Ireland's counsel again moved for a mistrial. The trial court denied the motion for mistrial. The court found, among other things, "In this case, a spectator who blurts out the word, 'guilty,' even in light of the prior outburst is not the type of conduct that the court believes would prejudice or influence this jury or in any way does the court believe it would increase any pressure on this jury to reach any particular verdict."

B. Relevant Law

A mistrial based on spectator misconduct not attributable to any party is warranted only if the misconduct is "'of such a character as to prejudice the defendant or influence the verdict.'" (People v. Chatman (2006) 38 Cal.4th 344, 368-369 (Chatman).) Spectator conduct of such character is likewise ground for reversal of the judgment on appeal. (People v. Myles (2012) 53 Cal.4th 1181, 1215.) Spectator misconduct violates federal constitutional standards if the misconduct is "'so inherently prejudicial as to pose an unacceptable threat to defendant's right to a fair trial....'" (Chatman, at p. 369.)

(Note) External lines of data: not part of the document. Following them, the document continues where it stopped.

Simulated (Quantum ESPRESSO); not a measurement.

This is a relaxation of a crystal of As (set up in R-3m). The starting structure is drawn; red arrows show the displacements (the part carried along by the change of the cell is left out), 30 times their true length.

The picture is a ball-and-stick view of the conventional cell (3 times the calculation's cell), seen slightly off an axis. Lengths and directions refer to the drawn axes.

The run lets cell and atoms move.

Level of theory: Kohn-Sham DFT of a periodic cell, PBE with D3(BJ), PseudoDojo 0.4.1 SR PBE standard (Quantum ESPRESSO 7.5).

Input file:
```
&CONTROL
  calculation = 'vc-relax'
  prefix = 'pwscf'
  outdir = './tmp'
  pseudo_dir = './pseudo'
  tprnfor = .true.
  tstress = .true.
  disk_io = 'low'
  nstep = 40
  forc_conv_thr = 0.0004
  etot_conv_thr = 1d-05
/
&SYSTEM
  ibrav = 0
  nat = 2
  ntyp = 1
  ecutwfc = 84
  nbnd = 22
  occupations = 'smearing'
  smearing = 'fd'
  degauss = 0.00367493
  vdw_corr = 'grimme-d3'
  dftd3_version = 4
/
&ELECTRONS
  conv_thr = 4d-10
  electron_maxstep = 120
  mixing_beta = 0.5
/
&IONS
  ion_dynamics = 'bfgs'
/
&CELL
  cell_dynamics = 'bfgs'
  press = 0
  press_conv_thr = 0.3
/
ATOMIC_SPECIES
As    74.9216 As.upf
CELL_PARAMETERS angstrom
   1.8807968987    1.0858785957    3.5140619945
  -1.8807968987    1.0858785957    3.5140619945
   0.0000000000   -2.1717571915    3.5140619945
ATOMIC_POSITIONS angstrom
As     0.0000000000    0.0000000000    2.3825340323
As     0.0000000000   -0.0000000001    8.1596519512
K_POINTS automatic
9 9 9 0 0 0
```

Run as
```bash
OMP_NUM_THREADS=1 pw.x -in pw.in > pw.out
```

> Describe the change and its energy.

We review an order denying a motion for a mistrial under the abuse of discretion standard. (People v. Collins (2010) 49 Cal.4th 175, 198.) "Under this standard, a trial court's ruling will not be disturbed, and reversal of the judgment is not required, unless the trial court exercised its discretion in an arbitrary, capricious, or patently absurd manner that resulted in a manifest miscarriage of justice." (People v. Wilson (2021) 11 Cal.5th 259, 304.)

"'[B]ecause a spectator does not wear the same cloak of official authority as a prosecutor, most instances of spectator misconduct will likely be more easily curable than those of a prosecutor.'" (Chatman, supra, 38 Cal.4th at p. 369.) In cases of spectator misconduct, "'"prejudice is not presumed"'" and "'"it is generally assumed that such errors are cured by admonition, unless the record demonstrates the misconduct resulted in a miscarriage of justice.'"" (Ibid.) "'"A mistrial should be granted if the court is apprised of prejudice that it judges incurable by admonitions or instruction."'" (People v. Silveira and Travis (2020) 10 Cal.5th 195, 298.)

C. Admonitions and Preventative Measures Cured Any Prejudice

The two instances of spectator misconduct in this case were quite serious indeed. The trial court found the first outbursts to be "serious," "surprising," and "profane" and recognized that it had never presided over a trial in which there were two such instances of spectator misconduct.

When making the first motion for mistrial, defense counsel claimed other profanities had been directed at her and Ireland and, during the previous week, other spectators had made gasps and other noises. The trial court stated on the record it did not hear those other profanities, gasps, and noises and "nothing that happened last week was at all similar to what happened yesterday." Ireland cites to nothing in the record to counter the trial court's findings.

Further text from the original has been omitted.